I think I’ve been wooshed. Bummer.
I almost started to create Lesbian Fiction last night. As lovely as that thought is, I hope I managed to rescue myself from a specialist sub-genre.
Because I know how poor your impulse control is.
Hey, I have fantastic impulse control. I just also happen to have an overwhelming wiseacre impulse, clocking in at over 42 MegaChandlers (MCh).
It’s a disability, really.
Er, I mean, “Could I be anymore disabled?”
But do you also have a third nipple? Because, really, that’s just hot.
No, no superfluous nipple. Just the regular fluous ones.
At least, I’m pretty sure. I don’t own a full-length mirror - but I think I’d have noticed by now…
Well, that’s good. Because the superfluous ones … well, then you have to deal with the cape and the secret identity, and have you ever tried to put glasses on a nipple? It’s just terribly difficult, really.
Not to mention the problems inherent in your third nipple trying to hold down two jobs or have any kind of social life …
I just meant I need as much help as possible. At this point I’m willing to take material from anywhere, even if it has no relevance to my plotline. I’m a bad, bad writer-type.
I’ve hardly written anything in several days, and I’ll be busy most of this week…this weekend and Thanksgiving are really going to have to pull my fat outta the fire.
Sadly, this thread of conversation has conjured an indeliable image in my mind of a slightly more… masochistic Green Lantern Corps.
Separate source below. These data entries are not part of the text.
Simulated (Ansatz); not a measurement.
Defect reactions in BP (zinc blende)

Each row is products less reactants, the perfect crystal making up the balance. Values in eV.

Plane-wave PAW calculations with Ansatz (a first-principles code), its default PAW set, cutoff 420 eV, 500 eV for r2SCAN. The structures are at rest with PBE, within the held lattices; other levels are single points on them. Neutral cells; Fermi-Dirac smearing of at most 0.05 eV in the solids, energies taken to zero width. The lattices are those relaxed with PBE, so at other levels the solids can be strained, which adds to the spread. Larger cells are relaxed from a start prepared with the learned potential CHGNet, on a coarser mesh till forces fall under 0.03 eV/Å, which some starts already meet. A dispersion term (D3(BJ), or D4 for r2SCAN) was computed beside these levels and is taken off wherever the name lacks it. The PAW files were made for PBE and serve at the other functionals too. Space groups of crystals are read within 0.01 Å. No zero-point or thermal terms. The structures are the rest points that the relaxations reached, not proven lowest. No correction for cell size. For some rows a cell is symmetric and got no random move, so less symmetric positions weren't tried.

Hmph. I just did my first sex scene in 30,000 words … no superfluous nipples … not, actually, all that exciting (more implied than stated, if you see what I mean) … It has, however, had the effect of distracting my main character from the subject of hippogriffs. Which is probably a good thing.
(Hmmm. Sex scene involving hippogriffs? Nah … they’d probably just fall off.)
Well, I’m kinda behind, but I’m still holding out hope. I just broke 20K tonight, which I didn’t expect! I’ve still got so far to go, though…
I blame it on my characters. The two main male leads have developed a mutual crush on each other but refuse to act on it (all entirely unplanned). My good guy is turning out not to be so good after all - I just wrote a big torture scene in which he gets some cold-hearted revenge. And my female main character is on the brink of (unplanned) suicide…
No resemblance to the original outline I had. Seriously. I t’s an entirely different story. But, it’s thus far a 20-thousand word story.
Since tricking Dopers into being in my book, my rate of writing has improved.
I’m still behind, though. 25000 two days late. Wah!
Hey, my big ambition is to get to 25000 TODAY, making me three days late.
OTOH, I’ve only actually written on my novel five days so far.
I’m torn: should I be proud that I’m able to crank out words at a better than 4k per writing day pace? Or ashamed that so far I’ve completely skipped writing on 12 out of 17 days?
The latter, I suspect. :o
Proud, and then dedicated to sitting down for the next seven days straight to finish. I challeng you!
(I could triple dog dare you if that sort of thing works on you.)
I broke 28,000 last night. I also uploaded the latest excerpt. That is as far as I have gotten.
19k for me, and I tell myself I’m not that behind since I restarted on the 9th. This weekend I hope to double that and get to 40k.
For some reason, coming up with names has been the thing I’ve been proudest of in this project. Before, when writing, I would agonize for hours over the proper name, and never included it if I didn’t need to. So far, I think I’ve made more proper names than I have in all my previous writing (which includes 2 basically incoherent novels and several short stories.)
24k and growing.
Zombie Guy Fawkes is about to blow up Parliament, woo woo!
Well, tonight is out – got a family birthday party to throw. But after that, yep, every single day until I’m done, at a minumum of 3k per day. And that DOES include Thanksgiving, it’ll give me a great excuse to eat and run before the inlaws get really deep into the “drink too much and restart all the old battles” part of the evening’s entertainment.
Your zombies seem more with it than most, if they can plot anything, let alone carry it out.
Well, it’ll be an inadvertent destruction brought on by eating the guys who lit the fuses and then eating the guys who would extinguish the fuses, so in a way, they’ll be responsible.